Central Asian state that hasn't quite turned its back on the Soviet past
KYRGYZSTAN LETTER:The mainly Russian population is aging. Young ethnic Russians and Ukrainians are leaving, writes MICHAEL FOLEY
KYRGYZSTAN WEARS its Soviet past lightly. A statue of Lenin, exhorting the people of the capital, Bishkek, to revolution used to stand in the main square, then called Lenin Square, but was moved. Not to an obscure suburban park or even the scrapyard, but to a slightly lesser square, one block away.
He stands, 10 metres tall, still pointing, with his jacket and coat open as he asks “What is to be done?”
Lenin was replaced by a statue of a flame-bearing woman, surrounded by symbols of the newly independent Kyrgyzstan.
A wonderful statue of Marx and Engels faces the American University of Central Asia, where, presumably, little of Marx and Engels is discussed.
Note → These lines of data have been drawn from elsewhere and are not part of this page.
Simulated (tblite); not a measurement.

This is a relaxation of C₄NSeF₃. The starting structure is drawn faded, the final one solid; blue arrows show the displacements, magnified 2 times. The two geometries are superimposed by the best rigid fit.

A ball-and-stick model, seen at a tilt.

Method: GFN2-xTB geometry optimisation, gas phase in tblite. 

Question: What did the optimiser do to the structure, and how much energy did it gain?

However, the compromise here is that their names have disappeared from the plinth, so they look like two anonymous Victorian gentlemen having an intense discussion, which, presumably, they often did in life. The hammer and sickle are still proudly carved into the pediment of the American University, as they are on so many buildings in central Bishkek.
However, the most remarkable relic of the former regime is in the State Historical Museum.
There are the artefacts recalling Kyrgyzstan’s pre-historic past and the history of its nomadic people, but what is remarkable is a collection of huge bronze tableaux recalling the revolution and the life of Lenin and a wonderful painted ceiling telling the history of the Soviet Union.
In most former Soviet countries, such an exhibition would have long been moved, but here in Kyrgyzstan it still stands, whether because of an ambiguity towards the recent past or just indifference is not clear.
In the immediate post-Soviet period Kyrgyzstan was seen as a beacon of democracy in the region. Not necessarily a very strong one, but clearly better than its neighbours.
That is probably still the case – its scores in indicators such as press freedom indexes are far better than those of Kazakhstan, Uzbekistan and Turkmenistan, countries with which it shares a border. It also has a border with China. However, its record is flawed with election irregularities, corruption, the harassment of opposition figures and journalists, and the closure of newspapers.
In the south there have been ethnic tensions between Kyrgyz and Uzbeks.
Two post-Soviet presidents have been swept from power, the second only a year ago.
Kurmanbek Bakiyev, who became president in 2005, was ousted following riots and demonstrations around the country due to high energy prices, corruption and lack of economic progress. The president also ordered the closure of several media outlets. As with previous political crises, the West took little interest, presumably because not enough people tweeted about it.
What interest there was came as a result of the presence of Russian and US military bases. The US base at Manas airport, the main international airport for Bishkek, serves the US military in Afghanistan.
There has been much speculation about the role of Russia and its president, Vladimir Putin, in the crisis. He was opposed to the renewal of the lease for the US airforce base, and there is no doubt that elements of the Russian media ran a campaign against Bakiyev.
Bishkek is a pleasant city, full of trees, shrubs and parks, which serve to hide or disguise the cracked concrete, the peeling plaster and rusting ironwork so common in most post-Soviet cities.
However, a few hours’ drive from Bishkek is Balykchy, right beside Issy-Kul, the enormous lake 182km long and up to 60km wide that dominates the mountains of northern Kyrgyzstan.
Balykchy shows starkly the real state of Kyrgyzstan, which is one of the poorest countries of the former Soviet Union. Here there are few trees to hide the closed factories, with the broken windows, rusting pipes and cracked pavements and roads.
The mainly Russian population is aging and falling in number. Younger ethic Russians and Ukrainians are leaving.
Old people try to sell visitors dried fish from the lake, waving their produce at passing traffic or surrounding anyone who gets out of a bus or car.
The ethnic makeup of Kyrgyzstan is, to a large extent, a result of Stalin’s policy on nationality.
Ethnic Germans were moved to Central Asia during the Great Patriotic War, Russians and Ukrainians were sent to a sort of frontier to run factories and other enterprises. Cosmonauts and pilots trained at Lake Issy-Kul, which was a closed, secure area. It was also a holiday area for the Soviet elite.
All collapsed upon independence, though it is believed Boris Yeltsin liked to holiday at Issy-Kul and a statue is said to be somewhere in the region.